A three-dimensional multimode lumped-element resonator for collective spin manipulation and dispersive readout

TL;DR

This paper introduces a 3D multimode microwave resonator that enables homogeneous collective spin manipulation and dispersive readout, demonstrating strong coupling with NV centers at millikelvin temperatures.

Contribution

The work presents a novel 3D multimode resonator design with engineered antisymmetric modes for efficient spin ensemble control and readout, advancing hybrid quantum systems.

Findings

Achieved collective strong coupling of 5.0 MHz with NV centers.

Demonstrated non-destructive dispersive readout.

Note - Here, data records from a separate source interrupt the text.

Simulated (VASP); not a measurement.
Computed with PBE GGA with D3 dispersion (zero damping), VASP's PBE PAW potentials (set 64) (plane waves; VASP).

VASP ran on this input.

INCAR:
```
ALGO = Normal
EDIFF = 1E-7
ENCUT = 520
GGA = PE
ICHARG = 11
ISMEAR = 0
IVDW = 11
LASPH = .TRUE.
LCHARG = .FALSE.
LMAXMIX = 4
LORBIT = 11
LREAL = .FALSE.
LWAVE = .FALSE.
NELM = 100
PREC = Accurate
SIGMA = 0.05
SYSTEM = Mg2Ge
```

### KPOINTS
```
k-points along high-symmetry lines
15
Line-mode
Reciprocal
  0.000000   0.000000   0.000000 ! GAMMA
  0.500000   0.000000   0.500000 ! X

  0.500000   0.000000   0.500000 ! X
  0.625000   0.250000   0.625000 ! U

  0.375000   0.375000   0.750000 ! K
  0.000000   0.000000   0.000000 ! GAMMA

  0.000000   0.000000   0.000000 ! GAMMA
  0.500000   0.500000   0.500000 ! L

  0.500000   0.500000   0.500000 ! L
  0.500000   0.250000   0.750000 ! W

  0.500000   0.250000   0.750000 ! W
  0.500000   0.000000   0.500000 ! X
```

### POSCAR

Developed a compact, tunable, high-homogeneity resonator.

Abstract

We report a three-dimensional lumped-element multimode microwave resonator that enables homogeneous collective manipulation and dispersive readout of a macroscopic spin ensemble. By exploiting geometric symmetry, two antisymmetric modes with strongly suppressed cross-talk are engineered to spatially overlap and couple to the same ensemble at distinct frequencies. Using negatively charged nitrogen-vacancy centers in diamond at 28 mK, we observe collective strong coupling with a coupling strength of 5.0 MHz and demonstrate non-destructive dispersive readout via a detuned mode. The compact design, tunable coupling, and high field homogeneity make this resonator a versatile device for hybrid spin-photon systems and multimode solid-state quantum technologies.